Douglas Rooks has been a Maine editor, columnist and reporter for 40 years. He welcomes comment at [email protected].
The Legislature is considering a bill to overhaul the state’s school funding formula on the grounds that it’s “outdated,” and that proposed changes would make distribution of the massive amounts of state aid to local districts — $1.5 billion this fiscal year — more “fair and equitable.” So far, so good.
The problems with LD 2226 begin almost immediately, however, based on a common misperception of why we have a formula and what it can be expected to do. It’s frequently contended property valuations don’t fully capture a town or regional district’s ability to pay for schools.
In many areas, second homes and shorefront property result in high valuations but residents’ incomes are relatively low, supposedly limiting their ability to pay property taxes. Critics say revising the formula to reflect those income disparities is the solution.

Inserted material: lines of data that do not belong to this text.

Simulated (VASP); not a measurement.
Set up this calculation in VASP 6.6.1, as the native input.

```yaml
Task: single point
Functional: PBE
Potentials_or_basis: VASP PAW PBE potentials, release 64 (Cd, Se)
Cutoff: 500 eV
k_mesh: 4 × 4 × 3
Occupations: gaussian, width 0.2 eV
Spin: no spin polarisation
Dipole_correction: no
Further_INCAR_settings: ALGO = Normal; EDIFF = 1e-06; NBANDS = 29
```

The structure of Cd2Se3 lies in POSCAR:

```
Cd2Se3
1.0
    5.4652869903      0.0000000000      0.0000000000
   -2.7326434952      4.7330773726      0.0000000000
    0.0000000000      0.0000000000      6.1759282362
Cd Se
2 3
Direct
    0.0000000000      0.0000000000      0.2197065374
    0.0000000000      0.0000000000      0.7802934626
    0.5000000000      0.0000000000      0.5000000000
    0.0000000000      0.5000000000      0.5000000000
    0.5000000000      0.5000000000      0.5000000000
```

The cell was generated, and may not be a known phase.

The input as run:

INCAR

But this approach fundamentally misperceives why we have such robust state funding — 55% of approved expenditures — and what its purpose is. Very few states make such large transfers of state money, raised chiefly through income and sales taxes, and send it directly to local budgets.
The rationale is clear: allow every public school in Maine to offer an adequate education without unduly burdening property taxpayers. Contrast, for instance, neighboring New Hampshire, which contributes very low levels of state assistance.
Property taxpayers are largely on their own. Property-rich communities can usually afford good schools while keeping taxes relatively low. Towns with scant property valuation often have poor schools combined with sky-high property taxes. Those fundamental inequities, which persist despite several court orders mandating reform, is exactly what Maine’s funding system avoids.
The 55% funding the state provides is an average; the actual percentage of local budgets so funded can vary from less than 10% to more than 90%. Simply put, many towns couldn’t afford a local school without state aid.
So while it’s tempting to think including local incomes would make distribution fairer, this is trying to accomplish something the formula isn’t designed to do. State aid essentially replaces local dollars, and does so with objective valuations for every municipality. And we don’t have to speculate about what would happen if incomes were factored into the distribution formula. We’ve already tried it.
Real estate “bubbles,” overvaluing of commercial property in particular, have occurred repeatedly before major recessions, most recently the “Great Recession” of 2008. Hot markets drove up municipal valuations and reduced state aid — temporarily.
Portland lawmakers convinced the Legislature to factor incomes into the distribution formula and the results were disastrous. Revised aid totals were all over the map, difficult to explain to legislators, let alone their constituents.
A University of Maine researcher later explained what happened. Income varies by only a factor of 2-1, meaning Maine’s “poorest” community has about half the income of the “richest.” Property values vary far more widely, at the time by 17-1.
Introducing income into a formula designed to rectify low valuations distorted it in ways no one could have predicted. The following year, lawmakers scrapped the new formula and went back to the old one.
While the rationale behind the new proposal is different, based on family poverty levels, the results would likely be similar. What sounds fair in theory runs afoul of how the formula works in practice.
There are parts of the new bill that attempt other adjustments, for transportation costs and special education. They may be justified but should be approached with caution.
What no one says aloud when the state is doling out $1.5 billion to some 277 individual school districts is that this is literally a zero-sum game. If rules are changed to pay one district more, another district will get less. It seems fair if your schools gets more, but unfair if aid declines — a potent factor amid reported discontent over property taxes.
If Maine were to consider a reform to truly increase taxpayer confidence in the system, it could be on the revenue side of the ledger, namely the uniform state property tax briefly in effect from 1973-77, before being repealed by referendum.
Under its terms, each town and city paid exactly the same property tax rate for schools, then $11.53 per thousand. Districts could raise more money on their own for improved or expanded programs, but the required tax burden was the same statewide. There were technical problems in implementation that contributed to the uniform tax’s unpopularity, but for a state so dependent on state funding for local services, it made sense, and still does.
As the Hippocratic Oath puts it, “First, do no harm.” Before lawmakers get into formula-shifting business again, they should take heed.